Swapping out in Emergencies

By Paul Murphy, author of The Unix Guide to Defenestration

You see a lot of serious Unix people talking about reducing swap/paging space to a typical 512MB ragardless of what the real memory is. Don't apply that rule without careful thought: remember, even mirrored, the cost of swap only runs about $50/GB and there are lots of uses for a fast file system that go beyond simple swap or paging.

Keeping swap space small relative to real memory is usually good advice for a large machine with a well understood workload but terrible advice for a small machine running a mixed or unpredictable workload. For example, if you're responsible for a 6800 running Oracle in 96GB of RAM, your memory usage will be predictable down to the megabyte and you'll have no use for 192GB of parking space. If, on the other hand, you're supporting email users on a 250 with 2GB of installed RAM, having 4GB of available process parking will eventually make the difference between normal operation and a parade of users going in to see the boss - and closing the door behind them.

For swap, along with everything else, I generally prefer simple internal storage without software mediated mirroring, but there are two exceptions:

  1. for larger machines like a V880 or better it can be worthwhile to transfer boot, dump, and swap, and all the other systems functions to something like the Sun 3310 SCSI array. This has separate power, up to 512MB cache, and does RAID 0+1 (striping for speed, and mirroring for redundancy) using its own CPU. It's relatively expensive, but you get a lot of speed and redundancy benefits without burdening your processors or using up internal space.

  2. on small, but truly critical, machines, like the company RADIUS server, it makes sense to put up with the pain and overheads associated with software mirroring to mirror the boot disk, including its swap space.
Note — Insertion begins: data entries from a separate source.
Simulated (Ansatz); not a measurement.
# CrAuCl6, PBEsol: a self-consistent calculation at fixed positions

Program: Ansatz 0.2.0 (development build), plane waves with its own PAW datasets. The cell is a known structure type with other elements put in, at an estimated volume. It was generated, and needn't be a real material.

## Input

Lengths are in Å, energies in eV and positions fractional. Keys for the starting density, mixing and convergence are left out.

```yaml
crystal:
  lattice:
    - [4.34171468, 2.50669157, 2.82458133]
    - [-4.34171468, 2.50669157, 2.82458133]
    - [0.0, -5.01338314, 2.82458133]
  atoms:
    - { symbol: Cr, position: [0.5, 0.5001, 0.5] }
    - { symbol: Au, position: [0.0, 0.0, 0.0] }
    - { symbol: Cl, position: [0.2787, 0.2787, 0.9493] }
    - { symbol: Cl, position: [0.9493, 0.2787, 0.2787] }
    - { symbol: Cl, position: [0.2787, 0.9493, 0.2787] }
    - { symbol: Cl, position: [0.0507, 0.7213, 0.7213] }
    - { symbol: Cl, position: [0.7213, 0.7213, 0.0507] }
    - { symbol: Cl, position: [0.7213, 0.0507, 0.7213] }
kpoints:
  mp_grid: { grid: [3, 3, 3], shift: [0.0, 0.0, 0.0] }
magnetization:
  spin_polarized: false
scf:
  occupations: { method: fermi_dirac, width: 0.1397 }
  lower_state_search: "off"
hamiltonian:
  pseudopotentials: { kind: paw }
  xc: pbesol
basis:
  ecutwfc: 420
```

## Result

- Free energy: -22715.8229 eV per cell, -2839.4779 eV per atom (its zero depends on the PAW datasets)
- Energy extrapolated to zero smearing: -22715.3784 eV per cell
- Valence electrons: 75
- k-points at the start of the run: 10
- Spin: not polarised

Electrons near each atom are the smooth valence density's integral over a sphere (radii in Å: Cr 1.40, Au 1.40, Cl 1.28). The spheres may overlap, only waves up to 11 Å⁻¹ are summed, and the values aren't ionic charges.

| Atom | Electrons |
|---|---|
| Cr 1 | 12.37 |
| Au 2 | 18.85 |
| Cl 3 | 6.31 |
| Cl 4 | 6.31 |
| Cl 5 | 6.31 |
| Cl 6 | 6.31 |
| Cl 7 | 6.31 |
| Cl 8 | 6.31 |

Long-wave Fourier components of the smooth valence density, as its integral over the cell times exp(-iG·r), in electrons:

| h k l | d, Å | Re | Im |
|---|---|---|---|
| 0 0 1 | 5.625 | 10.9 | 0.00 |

In all three cases, though, think carefully about workload and costs before committing to a configuration because, somewhere downstream, a few extra gigs of swap could save you from a stressful 3AM call in or a long struggle to maintain performance on an overloaded machine.

Two notes:

  1. if it's not your machine and you don't know whether the last guy installed mirroring, check /etc/vstab and vfstab.bak first. If the current or former mount point for / looks like /dev/md/dsk rather than /dev/dsk; assume someone's at least tried to set up boot mirroring using Disksuite.

  2. if you're using some form of mirroring on standard UFS filesystems, it's a good idea to turn on logging - see (man mount_ufs) as this turns ufs into a journaled file system and thereby enables fast recovery in case of a reboot from the mirror.